Organizations related to the gaming industry have denied loot boxes mirror the gambling mechanics of casino games.

The video game news site Kotaku first reported last November that the Entertainment Software Rating Board, a nonprofit that rates video games for age-appropriateness, did not consider loot boxes as a form of gambling.

“The ESRB does not consider loot boxes to be gambling,” a spokesperson from the board said in an email to the Tacoma News Tribune. “While the digital goods within a box or pack are mostly randomized, the player is always guaranteed to receive in-game content.”

The option to pay real money for clothing, weapons, and other in-game content has existed in video games for years and owes its ubiquity to increased industry competition, according to Jeff Pobst, CEO of Hidden Path Entertainment.

Game developers can now sell directly to players on online marketplaces whereas before they’d have to work through a publisher of sorts. To survive the flood of new competition, developers began making free games with the option to buy in-game content, many of which are found on mobile devices.

These so-called “microtransactions,” Pobst said, provoke the ire of gamers only when they’re included in games which previously did not have them. He pointed to the Star Wars Battlefront series as an example. The game series did not include loot boxes until the most recent title.

“When an existing game changes their monetization, that’s when people feel a promise has been broken,” Pobst said. “No one wants to break a promise. They just want to make something sustainable, and that’s the dilemma.”

Others believe the gaming industry is becoming increasingly reliant on gambling-like mechanics to make money, which, according to Keith Whyte, Executive Director with the National Council on Problem Gambling, could explain the reluctance of companies to recognize loot boxes as a form of gambling.

“They’re ever looking for ways to make these games and they’re becoming more aggressive — and for our concerns — more risky for addiction,” Whyte said.

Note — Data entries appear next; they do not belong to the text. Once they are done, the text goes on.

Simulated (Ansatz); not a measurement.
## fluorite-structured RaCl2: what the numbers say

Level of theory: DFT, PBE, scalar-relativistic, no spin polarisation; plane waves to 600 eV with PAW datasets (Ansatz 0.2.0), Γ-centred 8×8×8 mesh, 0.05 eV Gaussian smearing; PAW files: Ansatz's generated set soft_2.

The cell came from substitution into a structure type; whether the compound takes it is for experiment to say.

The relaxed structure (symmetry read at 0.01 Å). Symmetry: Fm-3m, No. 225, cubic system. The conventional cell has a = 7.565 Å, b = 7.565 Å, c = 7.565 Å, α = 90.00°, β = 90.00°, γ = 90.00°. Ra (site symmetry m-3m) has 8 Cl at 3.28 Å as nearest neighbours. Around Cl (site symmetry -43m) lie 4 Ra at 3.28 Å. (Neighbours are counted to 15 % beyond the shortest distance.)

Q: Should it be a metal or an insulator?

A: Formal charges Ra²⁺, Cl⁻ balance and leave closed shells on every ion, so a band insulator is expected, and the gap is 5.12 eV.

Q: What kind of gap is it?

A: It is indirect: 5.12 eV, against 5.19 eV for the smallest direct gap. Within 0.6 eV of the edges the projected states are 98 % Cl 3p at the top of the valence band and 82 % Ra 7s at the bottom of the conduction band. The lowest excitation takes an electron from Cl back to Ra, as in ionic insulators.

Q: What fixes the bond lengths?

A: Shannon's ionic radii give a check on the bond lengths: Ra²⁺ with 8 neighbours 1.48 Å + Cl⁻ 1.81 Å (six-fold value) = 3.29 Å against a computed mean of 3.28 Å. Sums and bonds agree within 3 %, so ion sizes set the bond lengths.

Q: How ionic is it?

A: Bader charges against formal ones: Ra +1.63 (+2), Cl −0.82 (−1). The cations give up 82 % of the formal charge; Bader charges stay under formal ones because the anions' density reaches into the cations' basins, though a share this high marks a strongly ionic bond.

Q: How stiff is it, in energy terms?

Whyte said his council believes free-to-play online casino games are an even more malicious example of developers cashing in off the reward system in people’s brains. One study found these games — also known as social casinos — normalize the gambling process for children and may lead to increased risk for addiction later in life.

While social casinos are not mentioned explicitly in Washington’s loot-box bill, they may be included under the text’s vague language, according to the Democrats behind the measure.

Ranker, the sponsor of the current bill, was more forthright: if it looks like gambling he wants it to be regulated like gambling.

Ranker believes the odds for chanced-based purchases should be made public, as Apple has done with some of its mobile apps. Such regulations, the senator said, are necessary to protect those too young to tell the difference between gameplay and credit-card spending.

“If (parents) realized how predatory these game are then they wouldn’t want them under their Christmas tree, they wouldn’t want them going to their kids,” Ranker said.